If anxieties were appendages, the forest floor would be buried in the corporeal masses of those shed by visitors, the trails impassable.
This is what flitted through my thoughts as I trekked through the, thankfully uncluttered, woods one recent December afternoon. It had been months since I had carved out the time to aimlessly explore nature. My head felt jumbled, my mind burdened with stress. Negative emotions had begun to bog me down, making me feel inept and creating a sludge that weighed down even the simplest routines. As I wandered through the snow-covered paths, absorbing the silence and smelling the crisp, fresh, pine-scented air my heart grew more buoyant with every step.
The study of ecopsychology suggests that because we evolved from the natural world, confinement to our man-made modern structures can contribute or lead to depression. Only in recent centuries have we moved more and more into highly developed, urban areas. Many of us spend our days staring at computers, watching TV or perusing social media on our mobile devices. Access to information has increased exponentially and we are constantly bombarded with a diverse array of stimuli. Taking that break to hike through the woods, or even taking a walk in a park can bring us closer to our natural roots, giving us a more grounded sense of belonging. There is also a calming effect derived from exploring the technology-free, natural beauty of the wilderness.
During my hike I reveled in the serenity even more pronounced during the cold winter months. Most of the birds had fled for warmer climates or moved to more suitable areas in search of a food source. Even my footsteps were muffled by fresh snow. Soon I noticed a glint of red alongside the path. As I approached I discovered a Christmas ornament hanging from a small tree! Further along I saw another. Then a third. I was captivated by the vibrant contrast. Yet I also found it unsettling, resenting the incongruity of these manufactured red balls littering my natural retreat. Although the scenes were lovely, I longed for the unbroken immersion in the ever-changing, natural purity of the forest.
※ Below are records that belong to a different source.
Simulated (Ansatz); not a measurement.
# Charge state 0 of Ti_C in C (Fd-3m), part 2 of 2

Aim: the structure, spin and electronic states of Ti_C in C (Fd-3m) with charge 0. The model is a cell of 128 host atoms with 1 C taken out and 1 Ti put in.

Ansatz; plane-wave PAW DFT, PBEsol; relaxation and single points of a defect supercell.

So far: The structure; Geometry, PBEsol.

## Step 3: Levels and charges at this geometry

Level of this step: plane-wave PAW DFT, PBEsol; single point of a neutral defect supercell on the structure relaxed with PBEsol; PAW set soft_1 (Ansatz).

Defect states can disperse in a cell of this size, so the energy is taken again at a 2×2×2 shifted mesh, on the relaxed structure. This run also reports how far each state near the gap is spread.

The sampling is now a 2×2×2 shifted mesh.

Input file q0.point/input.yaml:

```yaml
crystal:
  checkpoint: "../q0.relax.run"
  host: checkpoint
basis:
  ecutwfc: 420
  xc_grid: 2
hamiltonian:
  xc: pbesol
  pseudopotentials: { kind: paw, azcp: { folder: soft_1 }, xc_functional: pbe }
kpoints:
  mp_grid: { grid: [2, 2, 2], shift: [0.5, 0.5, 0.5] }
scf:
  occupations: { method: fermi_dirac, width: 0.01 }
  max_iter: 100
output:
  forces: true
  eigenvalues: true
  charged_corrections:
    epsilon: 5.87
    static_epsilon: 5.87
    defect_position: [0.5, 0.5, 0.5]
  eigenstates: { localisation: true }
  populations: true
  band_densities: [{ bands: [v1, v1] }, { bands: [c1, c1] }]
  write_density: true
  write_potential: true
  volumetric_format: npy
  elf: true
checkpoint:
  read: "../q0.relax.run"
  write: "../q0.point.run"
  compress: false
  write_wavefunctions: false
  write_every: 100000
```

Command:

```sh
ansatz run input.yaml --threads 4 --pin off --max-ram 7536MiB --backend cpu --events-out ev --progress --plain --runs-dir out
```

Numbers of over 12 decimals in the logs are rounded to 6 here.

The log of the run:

As I continued my trek along the trail, the man-made baubles finally ceased. Moving deeper into the woods, I spied another burst of red among the trees. Winterberries this time! Those imperfect scarlet balls infused the forest with festive color. Later I found a babbling brook flanked with icicles. These natural formations glinted and glowed, creating beautiful shapes that naturally decorated those woods. I knew then that I had found what I sought, nature’s perfect ornaments in the forest.
I had begun my hike as a brief interlude, expecting to return within the hour. More than two hours passed and the light had begun to fade when I begrudgingly pulled myself back to my jeep and drove home. Arriving home I felt lighter, having calmed my soul and sowed the seeds for the inspiration that grew from my visit to the forest.